Expect some surprises
If you haven’t already read about the tax law changes that have left some people owing more money than they suspected they would at the end of the year (or alternatively left them with a lot of questions) note that this filing season has brought about some big shifts. For example, the standard deduction nearly doubled (from $6,350 to $12,000 for individuals, and $12,000 to $24,000 for married couples filing jointly. The deduction for heads of households is now up to $18,000). The law also capped the amount you can write off for mortgage interest and property taxes and eliminated the deduction for home equity loans and lines not being used to improve your property, so even if you itemized in the past, it may make sense to take the standard deduction this year. Thankfully, whatever version of tax software you’re using or your human tax preparer can walk you through the changes if you’re still unsure how to proceed.

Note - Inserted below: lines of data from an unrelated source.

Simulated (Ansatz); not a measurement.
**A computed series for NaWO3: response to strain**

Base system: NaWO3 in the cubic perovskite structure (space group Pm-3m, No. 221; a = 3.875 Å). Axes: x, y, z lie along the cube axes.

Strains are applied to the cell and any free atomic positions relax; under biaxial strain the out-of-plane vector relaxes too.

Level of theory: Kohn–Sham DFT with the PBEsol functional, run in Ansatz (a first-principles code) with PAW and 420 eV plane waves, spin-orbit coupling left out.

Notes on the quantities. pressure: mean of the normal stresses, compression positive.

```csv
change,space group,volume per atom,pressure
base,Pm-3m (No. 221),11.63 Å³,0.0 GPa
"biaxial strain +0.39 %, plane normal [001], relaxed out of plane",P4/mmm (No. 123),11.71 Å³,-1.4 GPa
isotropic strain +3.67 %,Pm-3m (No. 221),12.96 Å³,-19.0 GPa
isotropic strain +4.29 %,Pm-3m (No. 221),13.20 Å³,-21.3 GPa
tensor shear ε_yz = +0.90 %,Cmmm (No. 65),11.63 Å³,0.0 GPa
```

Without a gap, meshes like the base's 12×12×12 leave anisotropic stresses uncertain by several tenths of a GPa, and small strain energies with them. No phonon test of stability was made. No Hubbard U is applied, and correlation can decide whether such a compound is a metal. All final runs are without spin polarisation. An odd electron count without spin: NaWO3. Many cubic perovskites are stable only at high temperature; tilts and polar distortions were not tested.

Overall, tax rates went down, but the IRS also changed the way employers calculate withholding, and many people may not have paid enough taxes throughout the year. The good news is that the IRS is waiving the penalties it usually levies on taxpayers who didn’t pay enough throughout the year, but you still may end up with a tax bill. You’ll want to take steps now to remedy a deja vu experience when you file next year.
How? By changing your withholding. If you didn’t revisit yours as the IRS suggested midway through 2018, you may have underwithheld under the revised withholding tables. You may even have started receiving slightly more in each paycheck without realizing it. (Damn you, direct deposit.) “There are a lot of people, who even though the tax amount they’re paying is lower, may end up owing money, or they may not get the same amount that they’re expecting,” says Eve Davis, president of In or Out Tax Services in Portland, Oregon.
Consider additional IRA contributions
There’s still time to lower your tax bill and put away some additional money for retirement. Tax deductible IRA contributions made through April 15 still count against your 2018 taxes. You can put up to $5,500 into an IRA ($6,500 for those age 50 and older) as long as you earn less than $63,000 as a single filer, or $101,000 for a couple filing jointly. The deductibility phases out as your income increases, and depending on whether you have access to a workplace retirement plan.
Also, if you have 1099 income, you can contribute up to $55,000 in 2018 or 25% of your earnings into a SEP IRA. Just make sure that you indicate your contributions are going toward the 2018 tax year, and not 2019.
Set yourself up for next year
If this year you find yourself in a crunch before April 15, unsure what the new tax law may mean for you, now is the perfect time to prepare for next year, and ensure you don’t find yourself right back here again. If you owed a lot of money, for example, you might want to consider increasing your withholding at work. It’s easy — just talk to HR and ask them for a fresh W-4, on which you’ll elect to have more withheld throughout the year. You can use this withholding calculator if you need help figuring out how much. Also, if there were documents you had trouble finding or you didn’t keep the best records, start channeling your inner Marie Kondo now to make changes that could make the process even simpler next year. You may find it’s easier than you thought to set yourself up for success in 2019.